Question

An open tank with a square base and vertical sides is to be constructed from a metal sheet so as to hold a given quantity of water. Show that the cost of the material will be least when the depth of the tank is half of its width.

Answer 1

Hint: Since we have a square base, so let us assume that the side of the base is x, and the height of the container is y. Find the volume (V) and total surface area (S) of the container by using the formula: $V=lbh$ and $S=2\left( lb+bh+lh \right)$. Since it is mentioned that the tank will hold a given quantity of water, so the volume will be constant. So, if we need to find the least cost of material, we need to minimize the surface area. So, find the derivative of total surface area with respect to x, and the maximum or minimum value of surface area lies at \[\dfrac{dS}{dx}=0\]
Now, to check whether \[\dfrac{dS}{dx}=0\] is maxima or minima, differentiate $\dfrac{dS}{dx}$ with respect to x. If \[\dfrac{{{d}^{2}}S}{d{{x}^{2}}}>0\], it is minima, else it is maxima. Then, find the relation between x and y.

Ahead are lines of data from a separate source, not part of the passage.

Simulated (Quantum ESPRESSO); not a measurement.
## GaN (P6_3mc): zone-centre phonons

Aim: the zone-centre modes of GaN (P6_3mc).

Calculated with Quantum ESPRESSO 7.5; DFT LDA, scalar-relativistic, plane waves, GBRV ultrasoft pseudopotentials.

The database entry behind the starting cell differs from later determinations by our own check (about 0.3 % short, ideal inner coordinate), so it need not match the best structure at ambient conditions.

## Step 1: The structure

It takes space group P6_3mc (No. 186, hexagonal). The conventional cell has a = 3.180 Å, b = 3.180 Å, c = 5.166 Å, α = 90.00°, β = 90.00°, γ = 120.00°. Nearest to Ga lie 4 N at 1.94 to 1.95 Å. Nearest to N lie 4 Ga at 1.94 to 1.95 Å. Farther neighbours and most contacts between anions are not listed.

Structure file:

Complete step by step answer:
As we have assumed that the side of the base is x and the height of the container is y.
So, by using the formula: $V=lbh$ and $S=2\left( lb+bh+lh \right)$, we have:
The volume of container:
 \[\begin{align}
  & V=x\times x\times y \\
 & ={{x}^{2}}y......(1)
\end{align}\]
The total surface area of container:
$\begin{align}
  & S=2\left( x\times x+x\times y+x\times y \right) \\
 & =2{{x}^{2}}+4xy......(2)
\end{align}$
Since it is open thank, so the upper surface area would be subtracted from the total surface area, we have:
$S={{x}^{2}}+4xy......(3)$
We can write surface area as: $S={{x}^{2}}+\dfrac{4V}{x}......(4)$
Since the volume of the container is constant. So, if we need to find the least cost of material, we need to minimize the surface area.
So, to find the derivative of total surface area with respect to x, we get:
$\dfrac{dS}{dx}=2x-\dfrac{4V}{{{x}^{2}}}......(5)$
To find maxima or minima value of the surface area, put \[\dfrac{dS}{dx}=0\], we get:
$\begin{align}
  & \Rightarrow 2x-\dfrac{4V}{{{x}^{2}}}=0 \\
 & \Rightarrow 2x=\dfrac{4V}{{{x}^{2}}} \\
 & \Rightarrow 2{{x}^{3}}=4V......(6) \\
\end{align}$
Since we have: $V={{x}^{2}}y$, so we can write equation (6) as:
$\begin{align}
  & \Rightarrow 2{{x}^{3}}=4{{x}^{2}}y \\
 & \Rightarrow x=2y \\
\end{align}$
So, we have depth as half of the width. But we need to confirm that this is the minimum value. So, differentiate $\dfrac{dS}{dx}$ with respect to x and check for various conditions.
Differentiating equation (5) with respect to x, we get:
$\dfrac{{{d}^{2}}S}{d{{x}^{2}}}=2+\dfrac{8V}{{{x}^{3}}}......(7)$
Clearly, \[\dfrac{{{d}^{2}}S}{d{{x}^{2}}}>0\] for any value of x, we can say that, the function is the minimum value of surface area.
Hence proved that the cost of the material will be least when the depth of the tank is half of its width.

Note:
Since it is mentioned in the question that the container has a square base, so we took the length and width of the container as x and height as h. The students must use the formula for the surface area as $S=2\left( lb+bh+lh \right)$ and not as $S=\left( lb+bh+lh \right)$ by mistake. Some students stop after finding the first derivative and conclude their answer. But, that is not the correct way to proceed. They must perform the second derivative test and make sure that the function is a minimum.